A people person
For many, though, people skills don't come as easily as technical ones, and that can lead to project breakdowns. Approximately one-third of business leaders do not succeed because of poor people skills, according to a global 2005–2006 survey of 5,000 leaders and human resource representatives by Development Dimensions International, Bridgeville, Pa., USA. François Chiocchio, Ph.D., PMP, Université de Montréal, Montréal, Québec, Canada, and Neville Turbit of Project Perfect Pty Ltd., Sydney, Australia, weigh in on the debate over people and technical skills.
A project manager cannot live on technical skills alone.
How important are people skills in project management?
Mr. Turbit: Project managers don't always have direct authority over people. They are competing for time and attention against a whole range of other activities. They are trying to get the attention of people and push along a schedule that is not necessarily aligned with what those people see as their schedule. Project managers need to be able to motivate people, get their attention, communicate with them and secure their involvement in the project.
Dr. Chiocchio: People skills are crucial whenever you have teams—and they're even more crucial when it's project management because effective project management uses matrix management. You have people that see the problems from different angles all the time. You need to be sensitive to how they understand the problems and make them sensitive to your own point of view. That takes more than problem-solving skills. It takes people skills to present issues in a respectful way that will be understood by others.
Which are harder to learn: people skills or technical skills?
Mr. Turbit: Technical skills are easier in many cases. It's sort of a logical thing to learn a language or how to write a risk assessment. It's all very mechanical. The softer skills of project management are much harder to teach, because you're really getting to the core of people. You're getting them to look at themselves and understand how they work and how they're motivated.
points of view
François Chiocchio, Ph.D., PMP, is an associate professor at the Université de Montréal, Montréal, Québec, Canada. His work focuses on collaboration and communication in the workplace, and performance assessments of individuals, project teams and organizations.
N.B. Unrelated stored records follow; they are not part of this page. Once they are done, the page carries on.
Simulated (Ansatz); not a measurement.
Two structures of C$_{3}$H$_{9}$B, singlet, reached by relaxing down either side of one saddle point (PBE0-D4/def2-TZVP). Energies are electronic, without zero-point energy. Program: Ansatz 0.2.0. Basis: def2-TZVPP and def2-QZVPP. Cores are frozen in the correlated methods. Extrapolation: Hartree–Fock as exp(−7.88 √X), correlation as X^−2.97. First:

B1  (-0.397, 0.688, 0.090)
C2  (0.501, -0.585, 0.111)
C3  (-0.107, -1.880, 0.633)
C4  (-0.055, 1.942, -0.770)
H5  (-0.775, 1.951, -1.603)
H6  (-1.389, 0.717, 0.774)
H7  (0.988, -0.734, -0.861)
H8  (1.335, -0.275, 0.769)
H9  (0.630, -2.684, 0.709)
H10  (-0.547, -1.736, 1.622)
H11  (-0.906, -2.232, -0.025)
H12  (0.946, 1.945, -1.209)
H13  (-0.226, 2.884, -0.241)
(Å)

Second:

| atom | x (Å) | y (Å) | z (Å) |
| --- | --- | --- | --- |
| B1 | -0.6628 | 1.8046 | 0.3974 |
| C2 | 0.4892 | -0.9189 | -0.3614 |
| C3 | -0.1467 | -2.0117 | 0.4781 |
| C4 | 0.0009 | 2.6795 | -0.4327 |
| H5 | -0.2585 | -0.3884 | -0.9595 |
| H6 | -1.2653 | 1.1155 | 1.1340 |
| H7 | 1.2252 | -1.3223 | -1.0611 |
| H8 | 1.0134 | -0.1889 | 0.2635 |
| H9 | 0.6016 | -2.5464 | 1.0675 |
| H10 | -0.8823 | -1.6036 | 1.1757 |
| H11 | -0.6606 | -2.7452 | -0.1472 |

Neville Turbit has more than 15 years of experience as a project manager. He is the principal of Project Perfect Pty Ltd., a project management software and consulting organization in Sydney, Australia.
Dr. Chiocchio: Project managers should have a “people track” in their project. It can be used as a mechanism to remind them they have people responsibilities. I would strategically make the first milestone super-short and almost not focus on the technical aspect of it, only on how the team has worked together. I may not say it specifically this way. In fact, I usually don't. I keep the focus on the technical stuff. But five minutes later, I'm talking about, “So how did we work together? Was I clear when I gave those directives? How did you speak to each other when you did work on this?” I appear to be really technically focused, but in fact, I'm very much concerned with how the team is building the trust within the team structure. That, for me, is paramount.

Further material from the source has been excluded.